The accountability of Turkish foreign policy

The accountability of Turkish foreign policy

As the civil war in Syria escalates, Turkey’s position becomes more and more controversial. In the beginning, it was the right thing to do to end friendly relations with the al-Assad regime, but there must have been a more sensible strategy that could have been pursued in order to avoid the complications that came later. Turkey failed in this respect and over-engaged itself with the opposition (or rather with a branch of the opposition), ending up in a position of undeclared war.

Despite the fact that it is utterly risky to engage in a civil war in a neighboring country, there seems to be no sign of a plan to revise this policy or an attempt to hide it from scrutiny. On the contrary, Turkey’s engagement with the armed opposition has been very public. The Western media exposes the opposition militias’ links with Turkey every day. As Qatar, Saudi Arabia and Turkey are reported to be the major powers behind the armed struggle in Syria by the foreign media, the Turkish media reporting from Syria also display the links, even with a tone of pride.

Under the turbulent circumstances, Turkey may be thought to be have been given a free hand to meddle in Syrian affairs, but we should not forget the fact that it is considered an international crime for a foreign country to support any party to a civil war. That is why no country is willing to expose its meddling in such affairs, except Turkey. What’s more, Turkey seems to be eager to present its meddling as a show of strength. The present government may think that it is Turkey’s birthright to have the upper hand in Syria, as the inheritor of the Ottoman Empire, but the present international order does not recognize imperial norms to be legitimate anymore.
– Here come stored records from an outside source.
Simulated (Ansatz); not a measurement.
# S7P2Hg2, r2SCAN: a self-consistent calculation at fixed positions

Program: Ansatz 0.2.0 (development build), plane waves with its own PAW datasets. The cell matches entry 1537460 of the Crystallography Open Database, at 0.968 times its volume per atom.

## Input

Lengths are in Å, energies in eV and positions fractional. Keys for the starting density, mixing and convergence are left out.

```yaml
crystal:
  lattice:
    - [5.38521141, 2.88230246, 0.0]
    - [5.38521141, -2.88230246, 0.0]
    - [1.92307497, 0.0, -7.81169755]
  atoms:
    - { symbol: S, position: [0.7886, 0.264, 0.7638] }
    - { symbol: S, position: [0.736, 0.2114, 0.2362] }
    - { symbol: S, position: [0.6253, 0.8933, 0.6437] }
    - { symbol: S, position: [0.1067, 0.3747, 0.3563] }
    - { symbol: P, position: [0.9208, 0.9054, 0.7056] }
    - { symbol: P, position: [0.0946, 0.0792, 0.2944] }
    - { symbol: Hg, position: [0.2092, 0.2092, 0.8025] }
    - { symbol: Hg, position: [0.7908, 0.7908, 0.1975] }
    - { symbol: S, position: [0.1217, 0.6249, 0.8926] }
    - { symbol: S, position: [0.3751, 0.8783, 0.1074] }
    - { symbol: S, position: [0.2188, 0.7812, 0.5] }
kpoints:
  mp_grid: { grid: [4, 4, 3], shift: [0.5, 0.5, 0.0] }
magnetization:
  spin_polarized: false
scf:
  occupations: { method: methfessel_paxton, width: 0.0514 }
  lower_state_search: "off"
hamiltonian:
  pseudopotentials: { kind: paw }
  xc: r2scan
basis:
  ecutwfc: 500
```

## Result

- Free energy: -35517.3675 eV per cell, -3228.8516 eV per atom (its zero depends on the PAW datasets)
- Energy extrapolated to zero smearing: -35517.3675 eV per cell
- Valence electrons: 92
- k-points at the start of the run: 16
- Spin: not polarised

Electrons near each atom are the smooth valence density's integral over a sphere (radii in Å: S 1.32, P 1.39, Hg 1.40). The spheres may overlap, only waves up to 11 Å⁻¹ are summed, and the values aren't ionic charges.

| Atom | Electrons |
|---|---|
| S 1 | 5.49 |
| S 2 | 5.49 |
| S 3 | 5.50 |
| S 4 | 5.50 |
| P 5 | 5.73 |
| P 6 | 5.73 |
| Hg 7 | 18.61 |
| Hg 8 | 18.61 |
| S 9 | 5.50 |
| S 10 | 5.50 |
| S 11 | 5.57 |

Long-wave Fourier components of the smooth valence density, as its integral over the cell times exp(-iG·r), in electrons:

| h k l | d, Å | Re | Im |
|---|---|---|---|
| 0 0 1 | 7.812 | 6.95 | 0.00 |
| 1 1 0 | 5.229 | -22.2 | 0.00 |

Turkey needs to show strength in Syrian affairs also in order to prevent Kurds from gaining political power as the regime is dismantled and feels justified again in engaging in the civil war as a result of its concern about the Kurdish position. That is why just after the Syrian Kurds proclaimed some sort of autonomy in northern Syria, the pro-government strategists felt free to encourage the view of supporting pro-Turkish opposition forces, namely the Free Syrian Army (FSA), against the Kurds if necessary. Now, Turkmens in Syria are being portrayed as the hand of Turkey in Syria, against the Kurds. A similar policy was attempted in Iraq with Turkmens and failed, but this time, it is said that the majority of Syria’s Turkmens are Sunni, whereas half of Iraqi Turkmens are Shia. This means that now Turkey is engaged in regional conflicts directly and openly along national and/or sectarian lines.

In short, Turkish foreign policy seems to grow more shortsighted every day, and in such troubled times this foreign policy vision is not only going to be fruitless but will also tend to put Turkey in a very risky position. Turkey’s friends in its sectarian line, Qatar and Saudi Arabia, are not democratic regimes, and may be held less responsible at the domestic and international levels for their acts of meddling in Syria. Turkey is a democratic country and should be considered to be more accountable domestically and internationally.